Social data is being created at an unprecedented rate. Facebook has around a billion users, and Twitter is at the half-billion mark. That’s a massive amount right there. Now factor in Youtube, which features big audio and video files and has just passed the billion user mark too. Not to mention all the unstructured data being retained by other social media sites and by corporate social apps.
Here, then, are some tips on how to deal with the rising tide of social storage.
1. Small Bits
The first important thing to grasp about the storage of social data is that it comes in high volume but that each piece is relatively small. This is quite different from some other types of storage.

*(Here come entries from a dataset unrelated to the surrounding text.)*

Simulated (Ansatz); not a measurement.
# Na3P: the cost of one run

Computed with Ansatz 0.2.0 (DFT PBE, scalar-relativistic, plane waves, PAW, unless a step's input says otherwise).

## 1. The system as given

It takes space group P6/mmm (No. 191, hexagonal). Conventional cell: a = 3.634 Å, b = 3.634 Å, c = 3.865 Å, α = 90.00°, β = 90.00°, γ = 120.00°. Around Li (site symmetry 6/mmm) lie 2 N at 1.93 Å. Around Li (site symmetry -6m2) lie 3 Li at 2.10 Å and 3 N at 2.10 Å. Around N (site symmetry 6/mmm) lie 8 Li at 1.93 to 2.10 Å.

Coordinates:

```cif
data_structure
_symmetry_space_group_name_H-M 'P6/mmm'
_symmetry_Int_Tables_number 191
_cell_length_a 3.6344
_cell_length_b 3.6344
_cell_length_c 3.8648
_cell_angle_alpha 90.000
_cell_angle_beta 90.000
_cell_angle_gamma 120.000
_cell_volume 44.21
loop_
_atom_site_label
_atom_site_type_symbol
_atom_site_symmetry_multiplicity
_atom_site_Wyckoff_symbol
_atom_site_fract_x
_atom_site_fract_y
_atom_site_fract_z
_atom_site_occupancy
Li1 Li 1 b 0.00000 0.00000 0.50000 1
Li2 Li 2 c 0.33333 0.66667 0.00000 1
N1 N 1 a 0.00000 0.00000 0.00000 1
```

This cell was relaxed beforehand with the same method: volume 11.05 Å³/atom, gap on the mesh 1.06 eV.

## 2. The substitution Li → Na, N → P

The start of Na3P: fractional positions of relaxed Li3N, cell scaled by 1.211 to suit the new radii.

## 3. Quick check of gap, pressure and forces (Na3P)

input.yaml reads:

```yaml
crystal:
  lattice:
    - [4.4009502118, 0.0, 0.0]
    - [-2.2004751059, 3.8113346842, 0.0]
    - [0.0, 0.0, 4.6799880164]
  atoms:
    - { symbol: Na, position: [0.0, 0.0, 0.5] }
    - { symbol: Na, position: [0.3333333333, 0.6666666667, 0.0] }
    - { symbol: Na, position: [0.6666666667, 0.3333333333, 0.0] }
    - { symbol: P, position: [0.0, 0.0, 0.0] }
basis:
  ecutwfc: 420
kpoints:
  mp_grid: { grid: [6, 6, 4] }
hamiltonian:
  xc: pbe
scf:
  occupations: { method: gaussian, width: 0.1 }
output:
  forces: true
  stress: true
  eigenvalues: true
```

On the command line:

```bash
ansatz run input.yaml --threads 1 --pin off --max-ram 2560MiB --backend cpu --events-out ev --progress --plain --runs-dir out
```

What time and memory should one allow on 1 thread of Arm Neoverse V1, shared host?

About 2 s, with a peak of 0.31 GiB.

“Social media data is mostly small bits — blog posts, tweets, photos, etc.” observed Bill Peterson, Senior Manager, Big Data Solutions Marketing at NetApp. “Even videos are normally small ones.”
2. Object Lesson
There are different use cases for storing social media data. For example, companies like Twitter and Facebook have to store the data somewhere so it can be retrieved when users want to see it. In addition, organizations want to archive their social media data in bulk so they can try to analyze it and gain insight from this data. The former is known as the foreground copy whereas the latter is the background copy.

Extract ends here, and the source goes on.